Of all the rectangles each of which has perimeter 40 metres find one which has maximum area.Find the area also.
Answers
Answer:
Maximized area when the rectangle is a square with side 10 m, area 100 m².
Hope this helps you.
Step-by-step explanation:
By the principle of insufficient reason, we would expect the answer to be the most symmetric candidate, namely a square. Its side would then be 10 m and its area 100 m².
Now to be certain..
Let x and y be the length and width of the rectangle. Then...
perimeter = 40 m
=> 2 ( x + y ) = 40
=> x + y = 20
=> y = 20 - x
The area is then given by
A = xy = x ( 20 - x ).
We need to maximize this. How you do this depends on what you're learning in class.
Option A
If you're learning about quadratics and parabolas, notice that A is a quadratic in x. Plotting the curve A = x ( 20 - x ) = -x² + 20x, this is a parabola with a maximum at x = 20/2 = 10. So the value of A (the area) is a maximum when x = 10.

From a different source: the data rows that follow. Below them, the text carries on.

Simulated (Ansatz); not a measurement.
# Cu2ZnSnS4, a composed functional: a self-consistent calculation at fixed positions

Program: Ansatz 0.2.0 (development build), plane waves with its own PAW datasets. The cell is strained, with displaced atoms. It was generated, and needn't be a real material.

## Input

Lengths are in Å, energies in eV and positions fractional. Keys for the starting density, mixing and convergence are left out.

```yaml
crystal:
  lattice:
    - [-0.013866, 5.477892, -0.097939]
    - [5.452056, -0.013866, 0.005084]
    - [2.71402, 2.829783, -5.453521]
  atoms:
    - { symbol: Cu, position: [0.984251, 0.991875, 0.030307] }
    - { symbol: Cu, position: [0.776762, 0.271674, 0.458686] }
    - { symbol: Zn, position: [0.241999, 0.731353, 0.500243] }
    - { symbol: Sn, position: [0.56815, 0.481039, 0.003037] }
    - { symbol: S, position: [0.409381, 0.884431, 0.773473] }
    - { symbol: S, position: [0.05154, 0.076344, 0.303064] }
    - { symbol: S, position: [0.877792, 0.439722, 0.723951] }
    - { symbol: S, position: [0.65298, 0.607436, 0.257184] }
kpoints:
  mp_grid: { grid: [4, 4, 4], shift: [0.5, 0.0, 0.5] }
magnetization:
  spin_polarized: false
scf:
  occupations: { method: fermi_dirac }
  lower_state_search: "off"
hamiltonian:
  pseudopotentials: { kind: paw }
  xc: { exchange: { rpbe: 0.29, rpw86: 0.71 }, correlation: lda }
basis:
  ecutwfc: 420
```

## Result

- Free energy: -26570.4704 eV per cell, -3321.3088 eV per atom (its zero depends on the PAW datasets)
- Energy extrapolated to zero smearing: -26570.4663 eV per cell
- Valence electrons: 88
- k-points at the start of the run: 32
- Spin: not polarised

This gives y = 20 - x = 20 - 10 = 10 (so it's a square) and area A = xy = 100.
Option B
You're learning about calculus.
To maximize, find where dA/dx = 0.
dA/dx = -2x + 20 = 0 => x = 10.
Since we know that 0 ≤ x ≤ 20, the "critical points" where a maximum can occur are at 10 and at the end points 0 and 20. Just check the value of A at each of these ( A(0)=0, A(10)=100, A(20)=0 ) to see which is greatest.
Option C
You're learning about inequalities.
Complete the square and use the fact that u² ≥ 0, with equality when u = 0.
So here, A = - ( x² - 20x ) = - ( x - 10 )² + 100 ≤ 0 + 100 = 100. The upper bound of 100 is attained when (x-10)² = 0, and this is when x = 10.